Closed stoney95 closed 5 years ago
we use websockets, currently don't make any REST calls the only port we need / access is the standard https port 443
I'm forwarding that port already. But it's still not working. Is there a possibiltiy to run the SpeechRecognizer or start_continuous_recognition() in verbose
or debug
mode? Or is there any logging I could access? Because I only get no results and no error-msg.
I also tried running the service outside a docker-container without any internet-connection and then it behaves differently from running inside docker, so I think that there must be some kind of connection when running inside docker.
EDIT:
As port-forwarding is not the problem, i've been digging a little bit deeper.
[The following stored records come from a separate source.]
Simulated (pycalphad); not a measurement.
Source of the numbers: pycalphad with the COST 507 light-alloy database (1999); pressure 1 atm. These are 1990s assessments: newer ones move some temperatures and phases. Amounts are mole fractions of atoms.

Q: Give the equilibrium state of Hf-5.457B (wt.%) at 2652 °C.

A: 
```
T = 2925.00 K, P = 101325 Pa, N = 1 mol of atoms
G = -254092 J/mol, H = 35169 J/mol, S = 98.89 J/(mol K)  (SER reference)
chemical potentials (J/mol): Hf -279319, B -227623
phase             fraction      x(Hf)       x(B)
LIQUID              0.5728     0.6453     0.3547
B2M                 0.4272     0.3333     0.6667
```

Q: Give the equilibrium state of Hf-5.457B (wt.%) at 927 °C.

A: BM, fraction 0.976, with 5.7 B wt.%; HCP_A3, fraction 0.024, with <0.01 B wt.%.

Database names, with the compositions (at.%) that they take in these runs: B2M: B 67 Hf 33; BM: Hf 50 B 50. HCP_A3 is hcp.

Docker image I'm using is ubuntu:18.04
. My Dockerfile looks like the following:
FROM ubuntu:18.04
ADD . /code
WORKDIR /code
RUN apt-get update
RUN apt-get install -y build-essential libasound2 wget libssl1.0.0
RUN apt-get install -y python3.6 python3-pip
RUN pip3 install -r requirements.txt
CMD ["python3", "service.py"]
So setup is done like it's described here: https://docs.microsoft.com/de-de/azure/cognitive-services/speech-service/quickstart-python
Via tcpdump I found that the sdk is sending its requests to: westeurope.stt.speech.microsoft.com
When I do nslookup westeurope.stt.speech.microsoft.com
on my system I get the following response:
Server: ...
Address: ...
Non-authoritative answer:
westeurope.stt.speech.microsoft.com canonical name = crisfrontendweu.trafficmanager.net.
crisfrontendweu.trafficmanager.net canonical name = fe-prod4-weu.cris.ai.
Name: fe-prod4-weu.cris.ai
Address: 40.119.156.135
Doing this inside the docker container leads to:
Server: ...
Address: ...
Non-authoritative answer:
westeurope.stt.speech.microsoft.com canonical name = crisfrontendweu.trafficmanager.net.
crisfrontendweu.trafficmanager.net canonical name = fe-prod4-weu.cris.ai.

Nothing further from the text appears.